I am using maven 2 on a project and I recently discover that maven2 downloads 
many jars for my project even though my project has few dependencies.  All of 
my dependencies are in the provided scope as I expect the application server my 
application runs in will provide them.  It turns out the extra jars maven 
downloaded are never used.

Upon futher investigation, I come across a documentation on apache's maven site 
explaining transitive dependencies.  About half way down in the document 
there's table illustrating what dependencies will be loaded by maven.  This 
table is copied below.

     compile provided runtime test 
      compile compile(*) - runtime - 
      provided provided provided provided - 
      runtime runtime - runtime _ 
      test test - test - 


According to the table, a provided dependency's dependencies will be loaded in 
as provided except the test dependencies (third row of the table).  Why is this?

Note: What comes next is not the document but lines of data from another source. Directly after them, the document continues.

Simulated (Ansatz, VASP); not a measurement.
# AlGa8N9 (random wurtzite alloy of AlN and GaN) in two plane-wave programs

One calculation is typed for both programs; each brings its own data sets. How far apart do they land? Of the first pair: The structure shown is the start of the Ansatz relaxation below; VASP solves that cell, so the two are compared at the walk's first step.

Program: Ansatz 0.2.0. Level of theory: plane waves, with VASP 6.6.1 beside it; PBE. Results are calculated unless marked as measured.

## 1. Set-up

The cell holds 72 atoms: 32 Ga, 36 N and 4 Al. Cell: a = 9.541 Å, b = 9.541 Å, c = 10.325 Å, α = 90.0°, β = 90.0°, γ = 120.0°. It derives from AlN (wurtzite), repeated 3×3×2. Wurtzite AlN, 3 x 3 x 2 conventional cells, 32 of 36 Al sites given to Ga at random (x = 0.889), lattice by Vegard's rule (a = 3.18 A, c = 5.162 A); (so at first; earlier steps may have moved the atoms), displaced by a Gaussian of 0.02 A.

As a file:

By definition, a dependency in the provided scope is only needed at compile 
time, and it is not available at runtime or during tests.  So I will never need 
any of the dependency's dependencies for compilation.  Why does maven2 download 
the dependency's compile, provided and runtime scope dependencies?  I can 
understand if I need a dependency at runtime, then I will probably need the 
dependency's runtime dependencies also.  But why would maven2 follow the 
dependency graph for a dependency not needed at runtime?  Shouldn't the 
"provided" row above be like this?

      provided - - - - 



As it stands now, my repository grew very large quickly because maven download 
everything in the dependency graph.  This seems to be a bug to me.